One governor and 200 state legislators, and not a single one lists their primary occupation as advertising executive.
Who can blame them? Advertising is one of the only professions that has an image problem as bad as politics. Pop culture's current characterization of an ad man -- the boozing, womanizing, lying Don Draper of "Mad Men" -- might be an improvement from previous incarnations.
But maybe state government could benefit by having a legislator or executive who has run an ad campaign. Clearly, current officeholders can't see how deeply damaging the state government shutdown is to Minnesota's brand.
"A brand is a set of associations that resides in people's minds," said my former colleague Steve Wehrenberg, CEO of Campbell Mithun. Wehrenberg also teaches a course in the University of Minnesota's graduate school of strategic communication, in which his semester project is to create a campaign to resuscitate a troubled brand.
Next semester's target could be the state of Minnesota. The state's national image today is based on images of padlocked parks and locked-in partisanship.

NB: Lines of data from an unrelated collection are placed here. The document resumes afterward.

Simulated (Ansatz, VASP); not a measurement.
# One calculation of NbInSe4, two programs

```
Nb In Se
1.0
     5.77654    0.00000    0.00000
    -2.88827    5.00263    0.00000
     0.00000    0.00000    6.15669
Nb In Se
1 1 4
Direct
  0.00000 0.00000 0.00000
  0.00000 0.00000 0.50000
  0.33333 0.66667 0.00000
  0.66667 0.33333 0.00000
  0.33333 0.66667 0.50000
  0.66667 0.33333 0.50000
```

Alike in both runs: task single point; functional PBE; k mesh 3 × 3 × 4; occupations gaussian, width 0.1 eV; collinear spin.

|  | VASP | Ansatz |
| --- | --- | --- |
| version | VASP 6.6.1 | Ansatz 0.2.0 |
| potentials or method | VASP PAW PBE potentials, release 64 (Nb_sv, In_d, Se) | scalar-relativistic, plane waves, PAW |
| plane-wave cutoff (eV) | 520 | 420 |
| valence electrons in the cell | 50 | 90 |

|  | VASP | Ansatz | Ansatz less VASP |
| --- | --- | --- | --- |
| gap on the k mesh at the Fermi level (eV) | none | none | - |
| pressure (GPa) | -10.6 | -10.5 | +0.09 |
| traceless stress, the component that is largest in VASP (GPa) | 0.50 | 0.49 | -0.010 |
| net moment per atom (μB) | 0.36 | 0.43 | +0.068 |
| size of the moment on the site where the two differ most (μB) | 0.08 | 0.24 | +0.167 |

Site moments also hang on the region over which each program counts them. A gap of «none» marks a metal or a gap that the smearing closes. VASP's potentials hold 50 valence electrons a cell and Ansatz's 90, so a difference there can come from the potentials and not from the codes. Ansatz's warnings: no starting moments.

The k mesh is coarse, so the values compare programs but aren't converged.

And the national media sees the state as a canary in a coal mine for what's in store if Washington can't resolve its fiscal crises. Wisconsin was similarly used as a framing device for the national debate over public employee unions when its capitol was convulsed with protests last winter.
Shutdown stories have been splashed on the front pages of national newspapers. The Wall Street Journal and New York Times opined about it Wednesday.
Cable and network newscasts have routinely run reports and commentary on our dysfunctional democracy. And these brand-damaging stories have been echoed online, as well as on air via local and national talk radio shows.